Since the 1970s, hundreds of tombs and thousands of ossuaries, or ancient bone boxes, have been uncovered in the holy land. But one tomb unearthed in Talpiot in 1980 is being looked at differently now because it once held a box with this inscription: Jesus, son of Joseph. While biblical text tells us about Jesus of Nazareth, this box could show “physical” evidence he existed — and that he had a “family” beyond the Virgin Mary. Those are the claims in a new book from Emmy-winning investigative journalist Simcha Jacobovici and a documentary, “The Lost Tomb of Jesus,” from Academy-Award-winning director James Cameron. Jacobovici and Cameron were invited on TODAY to discuss this project. Read an excerpt of Jacobovic's book, “The Jesus Family Tomb”:

Vault of the ages

The most famous death in history was the Crucifixion of Jesus of Nazareth. Two millennia ago, in Jerusalem, Jesus was scourged and executed by Roman soldiers. The Gospels tell us that his body was taken down from the cross, shrouded in cloth, and placed in a family tomb belonging to one of his followers, Joseph of Arimathea.
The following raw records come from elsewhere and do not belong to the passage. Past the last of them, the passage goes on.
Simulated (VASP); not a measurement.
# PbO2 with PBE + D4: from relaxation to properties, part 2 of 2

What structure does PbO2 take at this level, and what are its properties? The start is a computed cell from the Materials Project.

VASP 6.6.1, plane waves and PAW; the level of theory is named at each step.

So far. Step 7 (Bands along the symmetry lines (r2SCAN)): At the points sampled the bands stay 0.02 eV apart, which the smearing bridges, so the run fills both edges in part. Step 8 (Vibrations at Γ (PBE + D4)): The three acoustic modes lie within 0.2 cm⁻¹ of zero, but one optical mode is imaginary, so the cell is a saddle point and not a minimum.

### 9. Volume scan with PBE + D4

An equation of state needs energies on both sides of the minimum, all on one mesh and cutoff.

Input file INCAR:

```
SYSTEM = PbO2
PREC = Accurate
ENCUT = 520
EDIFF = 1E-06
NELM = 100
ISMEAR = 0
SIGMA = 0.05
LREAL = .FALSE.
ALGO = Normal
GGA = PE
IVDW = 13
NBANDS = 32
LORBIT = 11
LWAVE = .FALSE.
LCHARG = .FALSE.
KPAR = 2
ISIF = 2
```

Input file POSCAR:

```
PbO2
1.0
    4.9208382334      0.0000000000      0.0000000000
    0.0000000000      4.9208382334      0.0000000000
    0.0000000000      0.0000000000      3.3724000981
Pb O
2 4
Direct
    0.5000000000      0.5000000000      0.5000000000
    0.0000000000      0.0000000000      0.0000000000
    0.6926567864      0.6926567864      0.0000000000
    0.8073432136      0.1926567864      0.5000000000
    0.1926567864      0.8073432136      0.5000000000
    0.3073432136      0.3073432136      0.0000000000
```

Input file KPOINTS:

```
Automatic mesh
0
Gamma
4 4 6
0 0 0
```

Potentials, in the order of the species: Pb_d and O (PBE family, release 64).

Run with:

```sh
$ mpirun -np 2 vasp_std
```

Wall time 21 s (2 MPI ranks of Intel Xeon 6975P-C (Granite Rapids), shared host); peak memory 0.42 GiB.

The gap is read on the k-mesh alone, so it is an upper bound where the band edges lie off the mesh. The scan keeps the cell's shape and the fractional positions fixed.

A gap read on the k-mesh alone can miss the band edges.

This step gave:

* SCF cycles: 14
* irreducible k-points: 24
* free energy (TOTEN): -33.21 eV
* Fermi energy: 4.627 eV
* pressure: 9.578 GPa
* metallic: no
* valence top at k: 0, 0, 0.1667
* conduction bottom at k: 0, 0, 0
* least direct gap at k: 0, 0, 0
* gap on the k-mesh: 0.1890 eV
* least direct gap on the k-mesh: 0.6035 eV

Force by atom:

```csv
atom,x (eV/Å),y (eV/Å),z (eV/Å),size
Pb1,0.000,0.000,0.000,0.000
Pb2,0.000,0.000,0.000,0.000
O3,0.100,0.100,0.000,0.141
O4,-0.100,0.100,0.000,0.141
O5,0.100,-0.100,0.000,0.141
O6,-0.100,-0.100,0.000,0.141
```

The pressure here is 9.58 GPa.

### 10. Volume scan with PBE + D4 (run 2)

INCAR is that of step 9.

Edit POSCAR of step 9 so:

On the third day, Mary Magdalene, Jesus’s trusted disciple, found the tomb empty — a moment that marks the origin of the Christian belief in the Resurrection. Out of all the millions of words and thoughts devoted to this event, how many people have ever asked why Jesus’s body was placed in a tomb carved out of stone in the first place, and not simply buried in the ground?

According to ancient Jewish laws still in effect today, bodies had to be interred in the ground before sundown on the day of death. Family tombs, cut into rock, qualified as “in the ground.” In most places, the bedrock of Jerusalem lay barely more than a few inches below the ground surface. For this reason, the dead were placed in preexisting tunnels, dug into local hillsides.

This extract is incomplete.